Bitcoin halving is a few months away. The halving of the leading coin is one of the major developments that is eagerly awaited by the crypto community.
This is partly due to the potential positive or negative effects that it could contribute to the market.
However the most likely group of crypto enthusiasts that would be affected are those involved in mining.
Why Bitcoin Mining and Halving Correlate
Mining has always been a crucial aspect in the existence of Bitcoin.
If we look at the key features of cryptocurrencies, mining is arguably the most important as it allows for the existence of blockchains and confirms transaction processes within the blockchain.
Since blockchain works within a distributed database, processing power is distributed on a network of computers from different users.
These users are then rewarded for lending their computing power in exchange for cryptocurrencies. Thanks to these process cryptocurrencies can maintain decentralization and Bitcoin depends largely on this protocol.
Halving possesses a major problem to miners as it would reduce by half the reward received by miners for lending their computer power to BTC ecosystem.
In addition, it also increases the difficulty process of mining for miners.
What could be the effects of halving
One of the major effect of Halving is in terms of crypto sentiments. There are expectations that Bitcoin Halving could correlate in an increase in the value of BTC. Since a decrease in reward for miners would lead to an increase in the shortage of BTC.

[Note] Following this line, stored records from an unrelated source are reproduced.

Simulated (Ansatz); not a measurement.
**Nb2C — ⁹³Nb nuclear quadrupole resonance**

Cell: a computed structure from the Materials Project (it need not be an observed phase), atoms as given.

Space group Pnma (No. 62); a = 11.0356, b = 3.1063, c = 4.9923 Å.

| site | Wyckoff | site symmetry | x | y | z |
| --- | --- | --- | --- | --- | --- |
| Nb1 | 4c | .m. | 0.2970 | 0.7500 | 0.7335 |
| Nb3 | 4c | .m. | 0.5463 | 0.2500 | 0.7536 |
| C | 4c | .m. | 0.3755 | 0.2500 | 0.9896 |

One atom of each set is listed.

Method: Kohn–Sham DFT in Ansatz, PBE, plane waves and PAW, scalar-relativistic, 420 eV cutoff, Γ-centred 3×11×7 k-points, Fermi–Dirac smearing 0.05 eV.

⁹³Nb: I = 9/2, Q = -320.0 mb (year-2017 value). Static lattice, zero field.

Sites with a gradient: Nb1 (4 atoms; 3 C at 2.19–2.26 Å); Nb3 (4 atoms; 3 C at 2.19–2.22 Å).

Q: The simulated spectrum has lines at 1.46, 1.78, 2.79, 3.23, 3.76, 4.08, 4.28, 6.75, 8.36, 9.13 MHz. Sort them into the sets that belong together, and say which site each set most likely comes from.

Invariably a continuous decrease in the supply of Bitcoin would lead to an increase in price. There is also a precedent that makes this assumption bullish.
The last Halving that occurred in 2016 resulted in Bitcoin spiking to its record level of around $20,000. According to reports from firm TradeBlock, estimated that the cost of mining a single BTC would sound from $6,851 to $12,525.
Therefore we can estimate that there would be a major decrease of miners on the Bitcoin network. As only established top mining firms would be able to survive the increasing costs.